Oahu homeowners who qualified for owner-occupant tax breaks by last Sept. 30 but did not get them will be eligible for a one-time tax compromise from the city under a plan approved by the Honolulu City Council Wednesday.
Officials with the city Department of Budget and Fiscal Services, who had anticipated Wednesday’s passage of Resolution 14-179, already have tax compromise claim forms for eligible homeowners available, as well as information about how the plan will work, at the website www.realpropertyhonolulu.com.
Eligible property owners have until Sept. 30 to submit their claim forms and necessary support documents.
But exactly how many homeowners are eligible for the relief is still uncertain. City finance officials estimate about 10 property owners will benefit.
Council Chairman Ernie Martin and Budget Chairwoman Ann Kobayashi, who introduced the measure, contend the number is significantly more.
The resolution is designed to help a segment of property owners who live on their properties but don’t already take the so-called "homeowner exemption" that’s available to them.
By itself, an $80,000 reduction in a property owner’s assessed value amounts to a savings of $280 (because all identified owner-occupants are taxed at the standard residential rate of $3.50 per $1,000 of valuation).
The impact of not obtaining the homeowner exemption was multiplied exponentially this past year, however, when Mayor Kirk Caldwell signed into law a bill passed by the Council creating the new Residential A tax class, and placing all 7,400 residential properties valued at $1 million or more and without homeowner exemptions into that category.
The Council raised the tax rate for Residential A properties to $6 per $1,000 of value in June (while leaving the standard Residential class rate at $3.50 per $1,000). That 71 percent increase in the tax rate, combined with soaring valuations in some neighborhoods, resulted in some Residential A property owners seeing their tax bills more than double.

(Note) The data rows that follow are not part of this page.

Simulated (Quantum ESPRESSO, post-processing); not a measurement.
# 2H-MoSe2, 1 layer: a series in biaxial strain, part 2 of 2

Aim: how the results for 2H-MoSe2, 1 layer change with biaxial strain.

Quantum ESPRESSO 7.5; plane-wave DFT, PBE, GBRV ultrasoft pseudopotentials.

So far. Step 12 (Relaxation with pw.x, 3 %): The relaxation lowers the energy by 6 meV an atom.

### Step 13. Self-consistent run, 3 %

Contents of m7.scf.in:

The Caldwell administration did not oppose the resolution, but city Budget Director Nelson Koyanagi expressed worries about how allowing the compromise would affect the city’s revenue stream.
The administration earlier estimated that the $6 rate on Residential A property owners would provide the city with $33 million in additional revenue.
Technically, the resolution leaves it up to Koyanagi, as budget and finance director, to decide what the "compromise" tax bill will be for each qualified homeowner’s claim.
But Jesse Broder Van Dyke, Caldwell’s spokesman, said late Wednesday that the mayor intends to assist all who qualified for an exemption by Sept. 30 and did not get one.
"Mayor Caldwell has directed BFS to give homeowners that are approved for relief the $3.50 residential property tax rate and BFS intends to do that," Broder Van Dyke said.